You are viewing a plain text version of this content. The canonical link for it is here.
Posted to solr-user@lucene.apache.org by Jorge Luis Betancourt González <jl...@uci.cu> on 2015/05/14 23:14:52 UTC

Re: [MASSMAIL]Re: High fieldNorm values causing really odd results

Hi Hoss,

First of all, thank you for your reply.

Sorry for leaving the Solr version out in my previous email, I'm using Solr 4.10.3 running on Centos7, with the following JRE: Oracle Corporation OpenJDK 64-Bit Server VM (1.7.0_75 24.75-b04)

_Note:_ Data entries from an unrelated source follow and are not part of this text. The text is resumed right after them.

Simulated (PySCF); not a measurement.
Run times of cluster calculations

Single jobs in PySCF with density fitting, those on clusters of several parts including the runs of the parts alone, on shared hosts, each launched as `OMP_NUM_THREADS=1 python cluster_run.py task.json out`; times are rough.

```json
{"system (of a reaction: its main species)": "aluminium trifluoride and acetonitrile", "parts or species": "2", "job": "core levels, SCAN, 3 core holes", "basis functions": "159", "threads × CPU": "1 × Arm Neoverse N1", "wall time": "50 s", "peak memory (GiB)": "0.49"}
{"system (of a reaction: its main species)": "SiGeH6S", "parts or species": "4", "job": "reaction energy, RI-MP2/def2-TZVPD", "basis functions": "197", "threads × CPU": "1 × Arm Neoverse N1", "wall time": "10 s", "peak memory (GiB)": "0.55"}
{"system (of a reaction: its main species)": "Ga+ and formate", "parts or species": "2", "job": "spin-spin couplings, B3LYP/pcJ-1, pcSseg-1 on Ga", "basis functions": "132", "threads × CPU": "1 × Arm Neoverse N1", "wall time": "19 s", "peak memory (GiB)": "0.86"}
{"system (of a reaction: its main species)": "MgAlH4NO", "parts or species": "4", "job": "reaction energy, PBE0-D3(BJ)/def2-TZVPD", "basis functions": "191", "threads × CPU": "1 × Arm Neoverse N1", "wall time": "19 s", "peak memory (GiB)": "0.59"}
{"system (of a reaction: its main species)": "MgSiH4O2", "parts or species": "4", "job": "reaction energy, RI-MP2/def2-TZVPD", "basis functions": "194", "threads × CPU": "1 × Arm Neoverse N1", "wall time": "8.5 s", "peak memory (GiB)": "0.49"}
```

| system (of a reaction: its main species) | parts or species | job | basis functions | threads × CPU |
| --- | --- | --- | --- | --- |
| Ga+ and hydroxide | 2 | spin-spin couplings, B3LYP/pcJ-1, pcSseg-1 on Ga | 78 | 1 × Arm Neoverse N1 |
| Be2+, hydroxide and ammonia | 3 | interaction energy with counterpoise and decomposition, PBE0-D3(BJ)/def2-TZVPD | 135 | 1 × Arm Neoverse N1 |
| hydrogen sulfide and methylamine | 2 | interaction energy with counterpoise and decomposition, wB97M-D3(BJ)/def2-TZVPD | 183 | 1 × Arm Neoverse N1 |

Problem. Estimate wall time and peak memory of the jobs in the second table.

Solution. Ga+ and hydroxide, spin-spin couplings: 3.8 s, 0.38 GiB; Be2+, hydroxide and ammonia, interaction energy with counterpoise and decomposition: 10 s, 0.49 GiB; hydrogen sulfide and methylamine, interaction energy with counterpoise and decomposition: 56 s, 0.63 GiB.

This are the relevant portions of my schema.xml

        <!-- Generic text field type -->
        <fieldType name="text" class="solr.TextField" sortMissingLast="true">
            <analyzer>
                <charFilter class="solr.HTMLStripCharFilterFactory"/>
                <tokenizer class="solr.StandardTokenizerFactory"/>
                <filter class="solr.ASCIIFoldingFilterFactory"/>
               	<filter class="solr.StopFilterFactory"
                    ignoreCase="true" words="stopwords.txt"/>
                <filter class="solr.LowerCaseFilterFactory"/>
               	<filter class="solr.RemoveDuplicatesTokenFilterFactory"/>
            </analyzer>
        </fieldType>

        <field name="title" type="text" stored="true" indexed="true" multiValued="true"/>

In this particular case I'm not using any special features, just a typical text field. I'm using the default similarity class provided by Solr, this is a pretty straightforward setup :)

Regards,

----- Original Message -----
From: "Chris Hostetter" <ho...@fucit.org>
To: solr-user@lucene.apache.org
Sent: Thursday, May 14, 2015 4:08:36 PM
Subject: [MASSMAIL]Re: High fieldNorm values causing really odd results


:       {
:          "match":true,
:          "value":655360,
:          "description":"fieldNorm(doc=5316)"
:       }
	...
: This match is in the "title" field, which has 119669 total terms (which 
: isn't such big number) and the total document count in this index is 

that smells like a bug -- by the looks of it an overflow bug?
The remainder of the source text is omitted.